Club Champs Format Changes Devalue Pool Play — And The Actual Results

A Great Lakes player feels the sting of a Regionals loss.
Photo by Nick Lindeke —

This opinion piece was submitted anonymously because the author is affiliated with USA Ultimate.

As a fan of ultimate not participating in the inaugural Triple Crown Tour, I haven’t been following the updates to its format as closely as a participant might. Now that the Club Championship are right around the corner I wanted to see how things were shaping up, so after checking out Regionals results I spent some time today reading through the Nationals format updates. They were announced this week by USA Ultimate after half the Regional qualifying events had concluded, a puzzling choice but not an unprecedented one: sweeping changes to this year’s championship format were announced just two days prior to Sectionals, whereas the Triple Crown Tour itself was made public only three days before Nationals in 2012.

The timing of last year’s announcement was viewed as problematic by some teams, who learned only after Regionals that those results determined what tournaments they would be allowed (or required) to attend the following year. This year, players have questioned not only the overhaul of a long-established championship format, but also the timing of its announcement—mere hours before the finalized roster deadline—because of how the new format may value roster depth differently.

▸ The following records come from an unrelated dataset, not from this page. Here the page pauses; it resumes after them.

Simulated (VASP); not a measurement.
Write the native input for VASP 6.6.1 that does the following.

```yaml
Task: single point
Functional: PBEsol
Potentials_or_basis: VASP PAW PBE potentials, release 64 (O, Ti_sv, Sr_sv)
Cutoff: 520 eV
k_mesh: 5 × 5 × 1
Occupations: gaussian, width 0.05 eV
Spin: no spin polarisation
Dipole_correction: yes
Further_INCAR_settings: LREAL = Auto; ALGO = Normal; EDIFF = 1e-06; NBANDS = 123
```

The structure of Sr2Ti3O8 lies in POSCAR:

Regardless, as October nears, the final rosters are set, the format is set, and all we’re waiting for is Regionals results from this upcoming weekend. We can already start to predict what Nationals has in store for us this year. Let’s assume the top seeds make it out of Regionals this weekend as predicted. We’ll use the Ultiworld power rankings to seed them into the new Nationals format, adjusting Furious to a 16th seed based on their “regular season” results (which has the added benefit that we’re left with only one within-Region pool play game on Thursday):

Pool A: Doublewide, PoNY, Truck Stop, Florida United
Pool B: Revolver, Ironside, Chain Lightning, Condors
Pool C: GOAT, Sockeye, Sub Zero, Madcow
Pool D: Johnny Bravo, Machine, Ring of Fire, Furious George

Let’s say Thursday sees no upsets, none of the sandbagging that some people predict the mid-tier teams might try in order to be more rested for Friday’s elimination game. If everybody plays it straight and the rankings hold, we get this round of 16 bracket:

Doublewide vs Furious George
Ironside vs Sub Zero
Johnny Bravo vs Florida United
Sockeye vs Chain Lightning

Revolver vs Madcow
PoNY vs Ring of Fire
GOAT vs Condors
Machine vs Truck Stop

If the higher-seeded teams move on, immediately we’re stuck with an uncomfortable result: Sub Zero, coming in as the 10th seed, could play exactly as well as a 10th seed but get relegated to the 13-16th bracket based on their regular season results—which don’t take Sectionals or Regionals into account. Sub Zero not only crushed their Section and Region, they also won the Chesapeake Invite with strong wins over other Pro Flight Teams.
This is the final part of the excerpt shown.